Williams v Compair Maxam Ltd [1982]: Facts and Principles

Williams v Compair Maxam

Case name & citation: Williams v Compair Maxam Ltd [1982] IRLR 83; [1982] ICR 156

Court and jurisdiction: Employment Appeal Tribunal, England and Wales

Decided on: 22 January 1982

The learned judge: Browne-Wilkinson J

Area of law: Redundancy; unfair dismissal

What is the case about?

When an employer is contemplating having to lay off employees, he or she cannot cherry-pick the employees they wish to retain. Instead, they must have appropriate redundancy criteria from which to select the employees who are at risk of being made redundant or laid off. This requirement for redundancy criteria was established in Williams v Compair Maxam Ltd.

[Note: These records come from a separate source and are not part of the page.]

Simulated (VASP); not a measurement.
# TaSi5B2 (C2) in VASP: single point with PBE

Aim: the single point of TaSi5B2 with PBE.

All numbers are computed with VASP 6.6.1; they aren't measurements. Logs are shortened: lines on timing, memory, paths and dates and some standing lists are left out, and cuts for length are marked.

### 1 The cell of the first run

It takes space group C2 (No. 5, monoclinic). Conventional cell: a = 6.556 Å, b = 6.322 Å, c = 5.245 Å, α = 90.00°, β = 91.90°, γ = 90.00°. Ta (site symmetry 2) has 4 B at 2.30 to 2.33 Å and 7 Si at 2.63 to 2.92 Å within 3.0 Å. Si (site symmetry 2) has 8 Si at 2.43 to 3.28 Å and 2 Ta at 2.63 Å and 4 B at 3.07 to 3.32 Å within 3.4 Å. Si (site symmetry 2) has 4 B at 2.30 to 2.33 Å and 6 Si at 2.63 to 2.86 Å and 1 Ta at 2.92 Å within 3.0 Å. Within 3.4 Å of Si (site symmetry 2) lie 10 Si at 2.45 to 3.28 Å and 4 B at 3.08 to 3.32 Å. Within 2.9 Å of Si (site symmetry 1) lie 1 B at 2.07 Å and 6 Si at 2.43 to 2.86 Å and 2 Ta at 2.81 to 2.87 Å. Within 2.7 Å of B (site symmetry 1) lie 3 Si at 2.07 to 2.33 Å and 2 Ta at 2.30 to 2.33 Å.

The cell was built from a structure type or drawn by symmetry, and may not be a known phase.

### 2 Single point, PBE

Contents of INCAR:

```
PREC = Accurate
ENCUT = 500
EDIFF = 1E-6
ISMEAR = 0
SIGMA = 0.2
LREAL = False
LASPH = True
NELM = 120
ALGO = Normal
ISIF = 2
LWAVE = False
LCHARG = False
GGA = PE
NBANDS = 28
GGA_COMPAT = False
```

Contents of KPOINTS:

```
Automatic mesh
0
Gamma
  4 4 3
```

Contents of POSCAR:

Case facts (Williams v Compair Maxam Ltd)

In this case, Compair Maxam Ltd was experiencing a drop in business and recognized the need to implement cost-cutting measures. Its departmental managers decided to select a team of core staff members who they deemed necessary to retain to ensure the continued viability of the business. They did not have any particular criteria for redundancy and instead chose based on personal preference; the Union was not consulted at any point. As a consequence of this, the remaining staff members were dismissed on the grounds of redundancy.

After that, a few of the employees attempted to file claims for unfair dismissal. They were unsuccessful at the tribunal, which found that the managers’ preference was a reasonable way of doing the job. They filed an appeal against this on the grounds that it was unfair, and their appeal was ultimately successful. It was held by EAT that there was an error of law when the tribunal reached the conclusion and that the dismissal selection was unfair.

The principles of redundancy

In the given case of Williams v Compair Maxam Ltd, the Employment Appeal Tribunal (EAT) outlined some guidelines that a reasonable employer should adhere to in the event that they intend to dismiss an employee on the basis of redundancy. It was emphasized by the EAT that these were not legal precepts but rather standards of conduct. They served as important guidance on the selection of employees for redundancy.

These principles are:

1. Notice of impending redundancies:

The employer would do their best to provide employees and their representatives with as much advanced notice as possible when there was going to be a redundancy.This will enable the union and employees who may be affected to take early steps to inform themselves of the relevant facts, consider the possibility of alternative solutions, and, if necessary, find alternative employment either within the undertaking or elsewhere.

2. Consultation with the union:

The employer will have a discussion with the union about the most effective ways by which the desired management result can be accomplished in a way that is fair to the employees and causes them as little hardship as possible. In particular, the employer would consult with employee representatives to establish selection criteria.

3. Objective criteria:

The selection criteria would be based, as much as possible, not on the personal opinion of the person making the selection, but on objective criteria. That is, the criteria should be such that it can be judged against things such as attendance record, efficiency at the job, experience, or length of service.

4. Selection based on criteria:

The employer would make every effort to ensure that the selection is made fairly based on these criteria. And it will take into account any representations or suggestions that the union may make regarding the selection.

5. Alternative employment:

Instead of dismissing the employees, the employer will look into providing them with alternate employment opportunities. He would see whether he could offer alternative employment.